Facilitating a Mass Sell-Off…

Numéro du REO

019-2927

Identifiant (ID) du commentaire

66261

Commentaire fait au nom

Individual

Statut du commentaire

Commentaire

Facilitating a Mass Sell-Off of Conservation Lands

When land is owned by Conservation Authorities, Ontarians trust that it will remain permanently off-limits for destruction. Outside of extraordinary circumstances, in which case there is direct approval from the Minister or a provincial agency, board or commission, Conservation Authorities are not permitted to sell off conservation lands for development. Bill 23 would remove the requirement for government permission, and allow the sale of conservation lands – including endangered or threatened species habitat, wetlands, and areas of natural and scientific interest. Where a sale is for “provincial or municipal infrastructure and municipal purposes”, the authority is not even required to consult on these dispositions.

Open Season for Sprawl on Wetlands

Many of Ontario’s rarest and most at-risk wildlife and habitats are concentrated in the same “crisis ecoregions” which the vast majority of the province’s people live, and where pressure for suburban residential, commercial and residential sprawl is most intense

This Bill would remove the power of Conservation Authorities to regulate or prohibit sprawl developers and land speculators from destroying wetlands, river or stream valleys, within their jurisdiction, in almost every case. It does this through Section 7 of the Bill, which would amend s. 28 of the Conservation Authorities Act to exempt any project that has received land use planning approval under the Planning Act from Conservation Authority regulations regulating water-taking, interference with rivers, creeks, streams, watercourses, and wetlands, or controlling flooding, erosion, conservation of land.

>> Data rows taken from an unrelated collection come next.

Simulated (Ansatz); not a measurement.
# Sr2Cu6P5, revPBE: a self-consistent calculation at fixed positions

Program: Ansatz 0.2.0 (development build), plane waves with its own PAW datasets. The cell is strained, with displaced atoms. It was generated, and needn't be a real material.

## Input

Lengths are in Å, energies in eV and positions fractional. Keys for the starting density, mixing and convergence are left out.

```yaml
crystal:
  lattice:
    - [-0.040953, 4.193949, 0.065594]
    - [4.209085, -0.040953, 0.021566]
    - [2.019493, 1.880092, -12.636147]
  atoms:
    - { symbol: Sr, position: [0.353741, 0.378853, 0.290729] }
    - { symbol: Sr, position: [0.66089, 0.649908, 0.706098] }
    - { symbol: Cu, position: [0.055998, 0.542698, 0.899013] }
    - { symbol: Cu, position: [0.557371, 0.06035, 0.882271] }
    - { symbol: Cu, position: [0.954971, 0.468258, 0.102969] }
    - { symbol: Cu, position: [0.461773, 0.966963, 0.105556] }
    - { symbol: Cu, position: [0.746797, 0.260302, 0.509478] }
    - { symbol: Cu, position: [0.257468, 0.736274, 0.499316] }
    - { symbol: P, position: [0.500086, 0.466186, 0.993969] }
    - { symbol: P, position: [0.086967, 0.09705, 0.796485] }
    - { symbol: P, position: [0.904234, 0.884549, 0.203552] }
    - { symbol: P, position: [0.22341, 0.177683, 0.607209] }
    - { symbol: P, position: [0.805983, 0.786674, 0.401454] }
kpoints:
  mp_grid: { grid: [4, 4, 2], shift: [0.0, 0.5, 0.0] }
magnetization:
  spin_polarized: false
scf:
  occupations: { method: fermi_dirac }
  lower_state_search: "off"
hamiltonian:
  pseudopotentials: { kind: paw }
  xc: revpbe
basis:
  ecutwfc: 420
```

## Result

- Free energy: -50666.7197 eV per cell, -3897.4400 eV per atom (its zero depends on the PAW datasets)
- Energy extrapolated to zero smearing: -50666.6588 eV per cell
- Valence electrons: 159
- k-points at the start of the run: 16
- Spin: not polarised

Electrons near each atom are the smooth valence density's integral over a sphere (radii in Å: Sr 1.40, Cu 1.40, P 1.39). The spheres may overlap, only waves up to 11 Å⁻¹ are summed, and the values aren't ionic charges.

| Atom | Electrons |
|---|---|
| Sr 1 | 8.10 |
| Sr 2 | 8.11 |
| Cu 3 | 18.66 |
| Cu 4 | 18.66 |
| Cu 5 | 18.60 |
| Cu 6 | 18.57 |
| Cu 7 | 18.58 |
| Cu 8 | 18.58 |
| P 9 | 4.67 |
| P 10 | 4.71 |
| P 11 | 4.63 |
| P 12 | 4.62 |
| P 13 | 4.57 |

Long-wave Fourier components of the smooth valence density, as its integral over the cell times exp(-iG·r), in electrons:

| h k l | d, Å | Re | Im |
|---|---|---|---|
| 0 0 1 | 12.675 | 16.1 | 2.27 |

Sections 8. (3)(a), 8(6)(a), 9 (1) (a), 9 (2) (a) & (b), 10 (4) (a), 10 (7)(a), 11(2)(1), 12 (2)(i) of the Act would remove the power of Conservation Authorities to protect the ecological function and potentially the long-term stability and viability of wetlands. It would do this by removing the power to regulate and refuse permits based on “pollution or the conservation of land”, and removing the obligation of the Minister to consider those matters in appeals.

Gagging Conservation Authorities

Bill 23 doesn’t just prohibit Conservation Authorities from protecting conservation lands, wetlands wetlands, river or stream valleys themselves. Amendments to s. 21.1.1 and s. 21.1.2 of the Conservation Authorities Act actually goes so far as to “gag” them – prohibiting them from providing Municipalities with the information they need in order to start protecting conservation lands themselves when they consider land use planning approvals.

If the Bill passes, Conservation Authorities will not be allowed to “provide under subsection (1), within its area of jurisdiction, a municipal program or service related to reviewing and commenting on a proposal, application or other matter made under a prescribed Act.”

The result will be a massive gap in Ontario’s system for protecting public safety and ecosystems, and ultimately, the unleashing of bulldozers and backhoes on cumulatively vast areas of wetland, forest and other sensitive areas currently off-limits for development.